Developing a Courageous Mindset

Stories, Life Lessons & Tips

Courage is key to Growth

A story

For the past few years, I have thought a lot about Courage. In particular, that the way we talk about courage is very different than what it feels like to actually BE courageous.

 

We admire courage, and for good reason. When we talk about it, we express our respect and our awe for the actions people have taken. We praise what courage looks like in action, and also its impact.

 

But we don’t often talk about what courage feels like.

Courage means feeling fear, and taking action anyway. Moving forward, and putting one foot in front of the other, even as we feel filled with anxiety and thoughts like “Do not proceed”.

So the personal experience of courage is actually feeling discomfort, but not letting that discomfort prevent us from taking action.

 

There is much written these days about the importance of discomfort. And for good reason. Discomfort is hard to sit with so tempting to avoid. It can be painful. It doesn’t feel good. It’s easy for our minds to interpret discomfort as, “Danger! I need to get myself out of here immediately to be safe.”

On the flip side, when we feel comfortable, we think we’re safe. That all is well in the world and with us.

 

Discomfort is tricky, because it doesn’t necessarily mean there IS danger that should prevent us from taking action. Discomfort can arise because of feeling tension due to: 

  • Ways we were socialized that were never in our best interest/ made sense in the first place (like being told to “go along” and not ask for what we want or need)

  • Self-limiting beliefs that we’ve internalized as “truths” (such as, don’t talk to the person 3 levels above you when you pass them in the hallway, or don’t ask for the raise)

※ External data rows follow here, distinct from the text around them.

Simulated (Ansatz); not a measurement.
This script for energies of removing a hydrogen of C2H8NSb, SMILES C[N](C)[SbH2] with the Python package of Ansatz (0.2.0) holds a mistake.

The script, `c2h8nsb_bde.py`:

  • Self-doubt (I don’t have what it takes or I’ll never be good at it so why try)

 

Discomfort, while not something that FEELS good, is actually an important key to our growth. In fact, the more can learn to sit with our feelings of discomfort, rather than trying to run away from them, the more we evolve and expand our range. We open up possibilities for ourselves when we get better at staying with our discomfort, and not letting it stop us from taking action.

 

A couple of years ago I decided to try out an experiment. An experiment around courage. While I don’t consider myself a risk-averse person, I’m not sure that how risk tolerant we are really matters when it comes to courage. Because courage is taking action at the exact moment we feel discomfort. And we ALL feel discomfort when we get to the limits of what we know and what feels familiar or safe.

I called my experiment around courage “Assertiveness experiments”, and basically anytime I wanted to take action but felt uncomfortable, I would force myself to do the uncomfortable thing.

It was hard each time, but the benefits were incredible. People shared information with me that I thought I shouldn’t ask for. I learned all kinds of things! People said yes to things that I didn’t think they would. And they said yes happily, with no angst.

So much positive momentum came from these assertiveness experiments that I continued to do them. I was of course feeling uncomfortable each time, but loving the wins each time too.

 

I brought this experience into my work with my clients, and challenged them to engage in their own assertiveness experiments. One of my clients said to me, “Right! And once I get good at it I won’t feel the discomfort anymore!”

“No”, I said. “By definition, you always feel the discomfort. That’s built into the equation each and every time. It is always about feeling discomfort, and taking action anyways. But you will learn, deeply, that you can withstand the discomfort. It won’t kill you. It won’t even harm you. It just won’t feel good. But you can take it.”

 

This sentiment has been shared in many ways, and one of my favorites that I have heard recently is: “It’s like carrying a rock around all the time. It does get easier. The rock never gets lighter. But we get stronger.”

Lessons in Life & Leadership

Discomfort is a way to show us what the current end of our range is. Perhaps you feel comfortable delivering on your key projects, or managing your team. But maybe client presentations or the feeling of not knowing an answer right away in a meeting scares the crap out of you.

 

We often interpret discomfort as a sign of danger, and then think we should retreat. But when we adopt a courageous mindset, we can remind ourselves to interpret our discomfort differently: places where we are uncomfortable show us the next step we can take to expand our thinking to create new possibilities for ourselves. We evolve by taking action steps and moving forward even as we sit in feelings of fear or anxiety.

A Tip

Let fear and discomfort act as guides. Tune into your body and into your mind. When you feel fear or anxiety or discomfort, but you know that taking action can help you move forward, take action. Pay attention to the benefits you create in your life.